Looking at that space, I presume the shower will be sitting against the left and top walls therefore best to fit the dwangs along where all the outside edges of the tray will sit, then lay the 18mm screw tight to the joists/batons then use some silicone to 'glue' the 3.6mm on top and screw that down onto the board @ 150mm spacing with 25mm screws and that will increase the whole board thickness to 21.6mm. Then tape all the corners/joins (primer the space, then a coating of membrane in the corners/joins and stick the edging tape to that then paint over it to seal) and at least 2 coats of the membrane - let one dry properly first.

Again, as far as the plasterboard is concerned it doesn't really matter if it's moisture resistant, TBH there isn't really such a thing but again just tank it well.
 
Hard to tell which ply it is from a pic though the colour does suggest it's hardwood, softwood tends to be lighter. No matter, as long as it's tanked well and properly supported.

Looking at that space, I presume the shower will be sitting against the left and top walls therefore best to fit the dwangs along where all the outside edges of the tray will sit, then lay the 18mm screw tight to the joists/batons then use some silicone to 'glue' the 3.6mm on top and screw that down onto the board @ 150mm spacing with 25mm screws and that will increase the whole board thickness to 21.6mm. Then tape all the corners/joins (primer the space, then a coating of membrane in the corners/joins and stick the edging tape to that then paint over it to seal) and at least 2 coats of the membrane - let one dry properly first.

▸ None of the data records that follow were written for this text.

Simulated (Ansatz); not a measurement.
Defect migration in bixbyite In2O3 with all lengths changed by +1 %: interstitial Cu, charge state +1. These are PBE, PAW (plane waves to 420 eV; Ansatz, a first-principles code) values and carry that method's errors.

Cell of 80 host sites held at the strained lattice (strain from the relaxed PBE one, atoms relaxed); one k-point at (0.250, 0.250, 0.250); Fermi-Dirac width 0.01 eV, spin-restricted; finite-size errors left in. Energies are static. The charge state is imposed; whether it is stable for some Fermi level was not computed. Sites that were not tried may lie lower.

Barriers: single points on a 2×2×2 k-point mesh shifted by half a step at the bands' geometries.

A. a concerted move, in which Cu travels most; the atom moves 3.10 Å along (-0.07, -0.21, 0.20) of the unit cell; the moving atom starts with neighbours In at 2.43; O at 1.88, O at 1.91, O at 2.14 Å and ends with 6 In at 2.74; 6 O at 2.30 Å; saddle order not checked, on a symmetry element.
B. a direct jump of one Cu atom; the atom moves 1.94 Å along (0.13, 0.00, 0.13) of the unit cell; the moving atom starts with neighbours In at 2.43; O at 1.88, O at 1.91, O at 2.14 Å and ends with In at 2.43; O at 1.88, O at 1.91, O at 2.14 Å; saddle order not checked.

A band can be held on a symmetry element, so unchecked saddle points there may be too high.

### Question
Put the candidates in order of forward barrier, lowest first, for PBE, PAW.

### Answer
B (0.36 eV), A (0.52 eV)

Again, as far as the plasterboard is concerned it doesn't really matter if it's moisture resistant, TBH there isn't really such a thing but again just tank it well.
Thanks Rob, sounds like a plan. I can cut the 600mm width ply I have as the tray is 800mm into 2 pieces 600mm x 800mm for the 800mm x 1200mm tray and tape that up then add the thinner layer of ply and repeat...all a bit more work but want to do it right, the pipe waste not easy to get to going to use a Macalpine flexi pipe from the shower waste to the pipe underneath...thanks again mate.